Sen tilts his head upward and closes his eyes. An aura of sadness replaces his good humour as joy surrenders to a sense of loss and the isolation of old age.
After a brief moment, the silence ends. The cloud lifts. Sen opens his arms with a smile and says with the enthusiasm of a young man: “Because of the loss, I feel that Rotary is my family. It relieves me of my loneliness and makes me feel cherished. Whenever I attend club activities and meet with young Rotary members, I feel especially close to them, as if I were at home with my children. I thank Rotary and the chadō for making me young and giving me love and energy.”
Pictures: Minmin Wu
Drinking tea with the master
As for the secret of his longevity, Sen says he neither smokes nor drinks. When he was young, he dabbled in martial arts (judo) and trained for many years as an equestrian. In 1967, he was chosen as a reserve rider for Japan’s national equestrian team, and has long served as president of the Japan Equestrian Federation. In 2008, he accompanied the Japanese equestrians to the Summer Olympics in Beijing.

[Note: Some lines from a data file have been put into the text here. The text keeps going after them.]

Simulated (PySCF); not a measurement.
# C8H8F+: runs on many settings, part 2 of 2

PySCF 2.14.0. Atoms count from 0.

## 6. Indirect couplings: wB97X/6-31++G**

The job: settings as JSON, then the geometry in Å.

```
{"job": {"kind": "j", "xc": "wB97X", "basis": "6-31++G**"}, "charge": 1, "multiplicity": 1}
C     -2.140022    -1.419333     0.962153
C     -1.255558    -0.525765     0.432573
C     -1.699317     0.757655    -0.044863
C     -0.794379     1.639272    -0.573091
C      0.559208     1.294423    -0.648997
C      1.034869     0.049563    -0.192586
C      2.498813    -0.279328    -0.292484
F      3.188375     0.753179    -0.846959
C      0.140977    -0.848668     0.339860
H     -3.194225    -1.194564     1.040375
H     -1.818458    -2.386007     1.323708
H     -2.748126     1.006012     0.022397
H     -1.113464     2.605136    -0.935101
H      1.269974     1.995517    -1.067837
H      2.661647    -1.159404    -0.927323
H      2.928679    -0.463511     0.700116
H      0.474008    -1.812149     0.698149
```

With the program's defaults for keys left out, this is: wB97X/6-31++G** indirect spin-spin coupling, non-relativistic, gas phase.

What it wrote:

In all these endeavours, “Tea drinking calms my mind,” he says, while demonstrating the Urasenke style of teamaking. “When my mind is quiet, I read books, which enriches my knowledge and helps me concentrate.”
Our tea prepared, Sen asks, “How is the taste?”
The lustrous concoction comprises a thick foam over the dark mixture of powdered green tea beneath. There is a sweetness in the astringency. Each sip brings a new sensation, the taste luxurious, but refined with a distinct flavour of the season.
The talk turns to Russia’s invasion of Ukraine — Sen had been invited to address a group of 200 young Rotary members at the Hotel Okura in Kyoto about humanitarian relief efforts undertaken by Japanese clubs and districts. “The tragedy of my early years is repeating itself,” he sighs.
While donations to help the people of Ukraine are important, Sen believes that moral and spiritual support are equally needed. “Young people need to be more vocal in their opposition to wars,” he says. “We must not forget about those who died during World War II. We are here today because of their sacrifice.”
It is approaching noon. The morning mist has dissipated. A ray of sunshine announces itself by lighting up the shoji paper of the sliding doors. The damp air, along with the lingering fragrance of fresh soil and new plant life in the garden, reinforces the sense of serenity that envelops the place.